Thursday, 20 September 2012

From one milestone to another

 

This arrived in the mail today. So it's official. I'm part of the Golden Key International Honour Society for being in the top 15% of my university cohort.

As thrilled as I should be, I'm petrified. By mid November I'll have graduated.

But I'm already feeling the pressure of having to make something of myself. After all, what good are a bunch of scholarships and awards if I can't make it in the 'real world'?

For the first time in a long time, I don't know where I'll be this time next year and quite frankly, it's scaring me.

When people asked what I do for work, I grew accustomed to the comfort of being able to tell people I hadn't finished my studies yet. In other words "back off, I'm not a failure (yet)" - while at the same time telling myself I'll worry about finding a job when the time comes for it.

So here I am, no more emotionally prepared than I was at the start of my double degree.

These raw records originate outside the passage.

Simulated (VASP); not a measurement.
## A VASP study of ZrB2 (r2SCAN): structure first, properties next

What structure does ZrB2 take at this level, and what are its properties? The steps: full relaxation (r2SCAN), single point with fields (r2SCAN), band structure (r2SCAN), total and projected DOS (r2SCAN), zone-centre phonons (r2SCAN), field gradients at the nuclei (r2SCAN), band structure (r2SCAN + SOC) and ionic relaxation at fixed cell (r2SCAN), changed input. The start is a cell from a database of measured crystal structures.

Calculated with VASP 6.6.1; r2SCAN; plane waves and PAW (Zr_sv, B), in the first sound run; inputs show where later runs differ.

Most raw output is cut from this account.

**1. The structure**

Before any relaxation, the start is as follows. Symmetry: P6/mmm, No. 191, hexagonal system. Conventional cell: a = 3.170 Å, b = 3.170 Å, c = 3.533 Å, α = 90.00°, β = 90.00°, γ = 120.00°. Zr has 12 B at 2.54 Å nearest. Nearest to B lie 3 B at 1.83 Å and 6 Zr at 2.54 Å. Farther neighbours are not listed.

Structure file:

I always knew I was getting myself into a competitive industry - but I didn't expect it to be so heartless either. I guess I'm all the more disheartened due to some drama that happened a few weeks back. I got a job at an agency I highly respected and admired, only to have it taken away from me in the most deceitful, unprofessional way.

To make things worse, I had given up my internship at another, smaller agency for this very position. An agency who were offering me a full-time job after university were I to stay on with them.

I was flung back to square one.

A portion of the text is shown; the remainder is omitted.